Revamping the modules system
The large number of different compilers, maths libraries, and MPI suites on the clusters causes confusion. The modules system works quite well for switching between them (it's a lot better than nothing, anyway) but sometimes causes more confusion because of dependencies between modules. Can this be improved?
Default environment
One possible improvement would be to have all new user accounts load a module called 'basic' that loads a standard set of modules. The 'basic' module could then be updated centrally as needed. For example I currently have a problem in that one of the clusters sets users up with 'score' 'pgi64' and 'ifort_em64t' by default. Later on we got a new compiler, so we now have an 'icc' module too, I want everyone to load that because it makes sense- it will add to the functionality of the 'score' module. But unless I edit all the users' config files by hand there is no way to do this. If I have to do the editing, I might as well edit them to use 'basic'. Good idea or not?
This idea has now been implemented on the reinstalled destiny cluster, mek-quake, and the workstations. It works OK but you have to be quite careful to purge the environment before loading it.
MPI confusion
The MPI modules currently enforce the correct choice of compilers by failing to load if you try to load the wrong MPI for your loaded compilers, or if you haven't got compilers loaded at all. Personally I find I almost always have the wrong compilers loaded for the MPI I want, and have to mess about for a few minutes to fix it. Should the MPI modules automatically load the right compiler modules themselves?
It seems like a good idea at first, but then you have the problem of dealing with conflicts- either I make the load fail with an error (and then it's almost the same as the current situation, but deals with the rare situation that no compilers were loaded) or silently swap the compilers. The latter seems to me to be asking for trouble. I could make the module be verbose about what it is doing, but that will probably mean learning more Tcl and could lead to problems when people load non-default modules in shell startup files.

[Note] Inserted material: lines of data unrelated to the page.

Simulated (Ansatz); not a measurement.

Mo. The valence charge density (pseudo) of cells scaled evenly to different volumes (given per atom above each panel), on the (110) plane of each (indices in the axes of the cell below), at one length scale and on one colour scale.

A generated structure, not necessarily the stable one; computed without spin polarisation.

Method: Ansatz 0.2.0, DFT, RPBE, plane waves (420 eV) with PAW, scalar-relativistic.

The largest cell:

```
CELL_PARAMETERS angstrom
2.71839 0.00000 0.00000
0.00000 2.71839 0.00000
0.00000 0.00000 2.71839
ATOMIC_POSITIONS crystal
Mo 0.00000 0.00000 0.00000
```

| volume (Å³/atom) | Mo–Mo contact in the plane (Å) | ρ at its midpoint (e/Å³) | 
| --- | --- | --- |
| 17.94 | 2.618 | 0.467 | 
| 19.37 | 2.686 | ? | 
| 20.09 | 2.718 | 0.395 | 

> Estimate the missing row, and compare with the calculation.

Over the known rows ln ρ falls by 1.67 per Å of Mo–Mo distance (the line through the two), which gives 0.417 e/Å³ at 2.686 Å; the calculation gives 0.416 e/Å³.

The problem with MPI is particularly acute because there is no one MPI library I can load as standard that will work for most (or even many) users so most people using MPI are going to have to fight with the modules.
The current attempt at a fix for this is to make a family of modules called 'environment' which load a compatible set of things. For example, we have environment/32-bit/parallel/lam/pgi on mek-quake, plus many others. The idea is that most people will just load one version of the 'environment' module in their .bash_profile and never see the underlying mpi and compiler modules at all.
Libraries
Currently library modules are very inconsistent. MKL forces you to load an Intel compiler module (and usually forces it to be one for the same architecture as your MKL) and the Intel compilers contain local tweaks that point them at the right MKL libs and includes when the MKL module is loaded. However this is inconsistent because you can perfectly well use MKL with gcc and loading the MKL module does not help gcc compiles find MKL.
Other library modules just set LD_LIBRARY_PATH and hope that the person loading them knows to put in -L and -I for compiling. That's not much help to the user. Experience has shown that explaining this in the module help doesn't help because people don't expect to need to look there. Maybe those modules need to write out instructions on loading (and therefore must never ever be loaded by default or that breaks other things...)
Some people have suggested having library modules append to a LIBDIRS and INCLUDEDIRS variable that all the compilers use, and people could use in their Makefiles. This is very attractive. However, what if the library is one which only works with a certain compiler (eg fftw2, which must be recompiled for each Fortran compiler). I'd have to make that library module conflict with the other compiler modules, as opposed to simply requiring the right compiler. Then someone's going to have fftw2 loaded and forget about it, and suddenly find they can't load a new compiler. How likely is this to happen?
The other problem is that some of the libs work with most compilers, but some combinations I have no idea about and no time to test. What do I do with those? If I don't put dependencies on them, does that send a signal that they're expected to just work?
I am also concerned about ordering effects- by using LIBDIRS and INCLUDEDIRS I am forcing an ordering of -L and -I options onto people. Is that likely to go wrong? What do I do when someone needs fine control of their linker? Tell them to mangle the variables by hand, tell them to unload all the modules and do it all the old fashioned way, suggest they run ld by hand (total control but really bad for anyone compiling MPI code), tell them to load modules in exactly the right order? Which of those is least bad?
Finally, what do I do about gcc and g77 to make them use the vars? I can't wrap them because every other security patch would stamp on that. I can't afford to uninstall the system ones and maintain my own. Only putting a dummy somewhere in the path like /usr/local deals with it, and that has other problems: it can't be an NFS PATH because it has to be at the start and then you're vulnerable to the network going down. If it's in /usr/local I can't maintain it on the workstations without building more infrastructure. Does anyone here care about gcc/g77 anyway?
Conflicts
It's a pity conflicts aren't automatically symmetric. A lot of the confusion in the past has arisen from my forgetting to make a pair conflict both ways. I really don't know what to do about that except test things more carefully.
Address space confusion
I have not been consistent with the 32/64 bit conflict. The compilers are handled by separate modules for 32 and 64 bit versions that conflict as needed, and the MKL libs in some places are done with one module and different versions for 32 and 64 bit versions. That's confusing for everyone and needs fixing. The fact that Portland ship 32-bit compilers capable of producing a 64-bit binary just complicates things even more.
Maybe I should just remove the 32-bit Portland from the 64-bit machines and force everyone to use explicit compiler switches to generate a 32-bit binary. But then there's the problem of stopping people from trying to link to a 64-bit library when they're compiling 32-bit code.
Two module trees, 32/ and 64/, which conflict? I never managed to make conflicts in .modulercs work quite right though.
Is it just easier to make the address length extremely explicit in the version of each module, load a consistent standard set by default, and let people work it out for themselves?
Possibly the whole problem just needs pointing out clearly in the documentation for the machines where this is an issue.